Hi Akhilesh!Breakup modes are caused by cone flex. When the diaphragm moves as a rigid piston, it acts pretty much like a single mass/spring system. But when the cone begins to flex like ripples on a pond, it begins to act more complicated, like several smaller masses and more rigid springs are included in the system.
Really, no loudspeaker is immune, high efficiency or low. Breakup modes are due mostly to diaphragm material and construction geometry. As you can imagine, a very rigid material will shift the breakup modes higher, but then they will break away more violently, having resonances with higher amplitide or Q. Less rigid materials might breakup sooner but with more damped modes. And the geometry of the cone can be used to set its breakup characteristics too.
There are those that try to limit loudspeaker operation to pistonic modes, and there is merit to that, but it is difficult and expensive. Most large-format cone drivers have their first flex below 500Hz, and even small cones usually flex by 1kHz. Dome tweeters are usually rippling in the top octave or the one below it. So avoiding breakup modes requires multi-way configurations.

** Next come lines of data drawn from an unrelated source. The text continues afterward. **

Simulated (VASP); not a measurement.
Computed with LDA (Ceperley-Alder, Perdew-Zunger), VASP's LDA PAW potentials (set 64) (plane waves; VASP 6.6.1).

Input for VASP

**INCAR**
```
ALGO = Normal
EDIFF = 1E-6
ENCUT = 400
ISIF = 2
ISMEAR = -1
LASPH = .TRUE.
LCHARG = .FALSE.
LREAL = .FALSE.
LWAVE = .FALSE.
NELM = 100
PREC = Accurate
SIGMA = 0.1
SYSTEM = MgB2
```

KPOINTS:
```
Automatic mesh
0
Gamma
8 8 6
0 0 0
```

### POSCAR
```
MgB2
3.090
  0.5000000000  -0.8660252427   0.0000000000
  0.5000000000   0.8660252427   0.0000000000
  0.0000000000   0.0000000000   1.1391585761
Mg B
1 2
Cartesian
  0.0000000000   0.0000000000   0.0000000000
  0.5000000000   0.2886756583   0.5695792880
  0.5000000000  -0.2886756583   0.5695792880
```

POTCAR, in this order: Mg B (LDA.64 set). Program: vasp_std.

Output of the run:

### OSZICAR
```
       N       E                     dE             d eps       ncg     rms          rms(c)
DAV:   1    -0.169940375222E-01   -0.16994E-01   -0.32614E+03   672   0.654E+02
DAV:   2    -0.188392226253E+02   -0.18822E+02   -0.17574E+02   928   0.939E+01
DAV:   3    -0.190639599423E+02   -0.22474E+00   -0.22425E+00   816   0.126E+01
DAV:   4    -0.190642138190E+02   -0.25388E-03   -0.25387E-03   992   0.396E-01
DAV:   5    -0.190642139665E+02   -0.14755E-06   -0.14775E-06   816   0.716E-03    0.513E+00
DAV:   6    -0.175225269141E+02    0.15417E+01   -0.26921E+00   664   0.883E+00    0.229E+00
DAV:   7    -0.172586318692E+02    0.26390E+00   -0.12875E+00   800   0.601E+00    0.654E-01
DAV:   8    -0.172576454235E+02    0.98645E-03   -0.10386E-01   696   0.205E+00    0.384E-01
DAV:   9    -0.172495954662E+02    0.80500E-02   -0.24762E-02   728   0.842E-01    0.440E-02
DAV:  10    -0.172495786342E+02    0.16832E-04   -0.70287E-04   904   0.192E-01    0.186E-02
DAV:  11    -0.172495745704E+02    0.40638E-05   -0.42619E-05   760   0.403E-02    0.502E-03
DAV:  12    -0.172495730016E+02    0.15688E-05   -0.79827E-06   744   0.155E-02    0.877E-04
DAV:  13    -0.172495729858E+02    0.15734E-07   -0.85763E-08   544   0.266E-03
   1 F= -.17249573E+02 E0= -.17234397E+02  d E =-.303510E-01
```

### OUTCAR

Some designs embrace breakup modes and build drivers that have controlled flex behavior. The whizzer used on some drivers exploits breakup modes to extend high frequency response. Even without the use of a whizzer, controlled breakup modes are responsible for high frequency performance of many drivers, of both cone and dome shapes.
It's really all about creating a convincing illusion. Certainly one wants to have a loudspeaker that makes an accurate signal reproduction, and I believe that the more accurate, the better. But perfection is a goal that probably won't be reached, and so the creation of a convincing illusion is a more realistic objective.